The National Weather Service storm dataset recorded the types and impact of severe weather events from 1950 - 2011. This analysis explores the storm dataset and answer 2 questions about these weather events:
Across the United States, which types of events (as indicated in the EVTYPE variable) are most harmful with respect to population health?
Across the United States, which types of events have the greatest economic consequences?
setwd("/Users/yingjiang/Dropbox/Education/Coursera/data_science_spec/data_science_c5/Projects/Project2")

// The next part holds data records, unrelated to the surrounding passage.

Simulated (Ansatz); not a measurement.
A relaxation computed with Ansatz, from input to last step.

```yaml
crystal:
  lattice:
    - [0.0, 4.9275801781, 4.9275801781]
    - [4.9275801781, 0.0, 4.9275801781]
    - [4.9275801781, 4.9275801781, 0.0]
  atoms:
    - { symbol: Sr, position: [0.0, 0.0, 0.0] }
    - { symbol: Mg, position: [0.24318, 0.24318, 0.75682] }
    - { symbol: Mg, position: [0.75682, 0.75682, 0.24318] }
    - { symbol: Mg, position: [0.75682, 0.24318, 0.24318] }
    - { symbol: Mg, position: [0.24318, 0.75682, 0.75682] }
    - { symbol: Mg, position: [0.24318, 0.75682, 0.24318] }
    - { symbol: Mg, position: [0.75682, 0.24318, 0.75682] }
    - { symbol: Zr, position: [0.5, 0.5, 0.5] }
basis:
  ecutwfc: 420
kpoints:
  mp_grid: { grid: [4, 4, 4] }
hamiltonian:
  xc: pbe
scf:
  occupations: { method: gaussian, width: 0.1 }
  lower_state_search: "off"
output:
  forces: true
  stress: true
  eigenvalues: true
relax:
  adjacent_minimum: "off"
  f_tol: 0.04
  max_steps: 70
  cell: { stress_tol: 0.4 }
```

download.file(url = "https://d396qusza40orc.cloudfront.net/repdata%2Fdata%2FStormData.csv.bz2",
destfile = "stormdata.csv",
method = "curl")
stormdata <- read.csv("stormdata.csv")
From the following document:
NATIONAL WEATHER SERVICE INSTRUCTION 10-1605; AUGUST 17, 2007; Operations and Services; Performance, NWSPD 10-16; STORM DATA PREPARATION; Pg 6: Table 1 (Table of allowed event types)
… copied the allowed event types from Table, into Microsoft Word (for Mac 2011, Version 14.1.0(130310)).
Copied the text into Microsoft Excel (for Mac 2011, Version 14.1.0(130310)).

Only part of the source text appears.